Ok, so you bought your used Chevy. It's got the 350 you wanted, so you can tweak it a little. Plenty of things to do to a small block Chevy for more power. You don't want to do too much, and you want to keep it smog legal. Lift laws are popping up all over the US, so that may be a consideration in building up your truck's suspension. Maximum allowable tire size laws, based on GVWR are in effect in many states. It would be a shame to build a truck that you could never drive on the street. If that's your goal, then good. Go as tall as you want. I personally wouldn't put larger than 36" tires on a full size Chevy. I recommend a maximum of 6 or 7" total, suspension and body lift. A 4" suspension lift, and a 3" body lift, fine. A 6" suspension lift, perfect. Body lifts have their perks, as well as downfalls.

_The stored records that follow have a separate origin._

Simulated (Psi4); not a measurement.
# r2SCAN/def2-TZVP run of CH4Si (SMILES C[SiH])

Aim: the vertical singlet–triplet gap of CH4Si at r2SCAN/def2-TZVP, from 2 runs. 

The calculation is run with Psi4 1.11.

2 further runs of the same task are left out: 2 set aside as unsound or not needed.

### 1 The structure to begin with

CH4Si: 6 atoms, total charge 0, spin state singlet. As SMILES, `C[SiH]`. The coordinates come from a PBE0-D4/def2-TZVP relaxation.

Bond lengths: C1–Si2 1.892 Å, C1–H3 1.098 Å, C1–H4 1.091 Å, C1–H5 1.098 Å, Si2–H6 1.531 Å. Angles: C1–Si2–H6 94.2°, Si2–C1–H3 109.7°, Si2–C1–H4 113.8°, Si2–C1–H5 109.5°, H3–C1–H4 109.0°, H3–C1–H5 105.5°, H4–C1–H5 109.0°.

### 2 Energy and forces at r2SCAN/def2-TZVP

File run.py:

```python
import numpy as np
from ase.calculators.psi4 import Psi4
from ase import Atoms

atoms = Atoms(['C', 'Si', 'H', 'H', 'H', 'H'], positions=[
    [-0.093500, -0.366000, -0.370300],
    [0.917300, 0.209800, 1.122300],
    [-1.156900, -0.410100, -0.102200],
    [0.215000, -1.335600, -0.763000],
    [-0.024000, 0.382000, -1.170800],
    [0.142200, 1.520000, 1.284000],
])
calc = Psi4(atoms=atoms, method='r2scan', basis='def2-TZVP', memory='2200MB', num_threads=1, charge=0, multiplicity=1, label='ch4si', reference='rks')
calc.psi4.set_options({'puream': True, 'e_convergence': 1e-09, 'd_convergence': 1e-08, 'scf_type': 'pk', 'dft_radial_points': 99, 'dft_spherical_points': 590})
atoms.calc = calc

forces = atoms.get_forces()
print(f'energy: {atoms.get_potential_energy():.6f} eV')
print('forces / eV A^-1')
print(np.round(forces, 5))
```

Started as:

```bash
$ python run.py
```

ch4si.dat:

The biggest drawback of a body lift is it's harder to reach the motor when you open the hood. A bonus? You can change your spark plugs easier than ever, through the wheel wells. You can easily get your hands up near the top bellhousing bolts. More room near the distributor too. Careful when loading the bed if you have a body lift. Stock, the bed sits directly on the frame rails. With a 3" body lift, the bottom of the bed will be 3" away from the frame rails. Odd that mini truck kits come with little 3" tall pieces of steel, that must be welded to the underside of the bed, to support this area. Full size lifts do not include these. A load of 2x4's is fine, the weight is distributed evenly, and supported. A ton of crushed stone may buckle the bed, directly over the wheels. It may not. I'm not willing to take that chance. Are you?

The benefits of a suspension lift, are less in number... More wheel travel, and articulation is a benefit. The ability to mount larger tires on the rig is another. Larger tires mean more ground clearance. Wheel travel is the biggest benefit. Depending on the lift components,
and maker, a suspension lift can actually improve your ride. The best lift configuration, in my opinion, is a softride type of kit. The perfect Chevy doesn't get it's bed loaded with a ton of crushed stone often. If it does, then you want a kit that includes blocks for the rear. If you have a Blazer, Burban, or a pick-up you don't plan on loading up, get a softride kit with 4 new leaf springs. This will reduce the likeliness of spring wrap.

Drivetrains. Well, you have your 350 motor. The best trans? The TH400 automatic. The best transfer case? The NP 205. The best rear axle? The GM 14 bolt, with the 10 1/2" ring gear. It's a fullfloating Salisbury design. It's ring gear is actually larger than the Dana 60's, which is 10 1/4". Up front, 1/2 tons and 3/4 tons used the GM 10 bolt. These are fine axles. A Dana 60, would be the best candidate for a swap. I'd keep the GM 10 bolt. Older GM's used a Dana 44 up front, also a fine axle. Now we know the strongest drivetrain.

The 350 needs some pep now. Remember a truck with a motor that has 90,000 miles on it, isn't the best candidate to hot rod. Theory, the weakest link is the link that gives. If you beef up your whole top end, the weak link is you motor's bottom end. The increased stress may be too much. The first improvement, would be an intake manifold. This is a truck not a 1/4 mile car. You want a dual plane type manifold. Designed to improve the low end of your rpm range. The Edelbrock Performer is a perfect example. The Edelbrock Torker is a single plane manifold, an example of what you don't want. To compliment the increase in intake flow, the exhaust flow should be increased. A set of Edelbrock Tubular Exhaust, similar to headers would be a good choice, as would headers. Just be sure they have a "bung" for you to screw in an Oxygen sensor if your truck uses one. There are many manufacturers. I used Edelbrock as an example, because the part names are widely known. A high flow catalytic converter, and a cat back exhaust system, round out the package. You can use your stock carb or TBI. Many aftermarket carbs are available. Be sure the one you choose is emissions compatible. If you think you want, and need a Holley 750 double pumper, think again. That's for the 1/4 mile car not the trail. A 600, 650, or 700cfm carb, with vacuum secondaries, is what you want. Be sure to keep all emissions equipment in tact. A roadside spot inspection could get your rig impounded fast if you don't. All of the engine mods I listed can be done in your driveway, except the exhaust (unless you can weld at home).

Those of us that are more handy, could do it all at home. A replacement cam is an option, but not the average do-it-yourselfer's task. All the work doesn't have to be done at once. I like to get all the parts I need to do a job like this, then do it. I may take months to get them all together, then work at installing them until I'm done. No matter how you do it, the end result is worth it.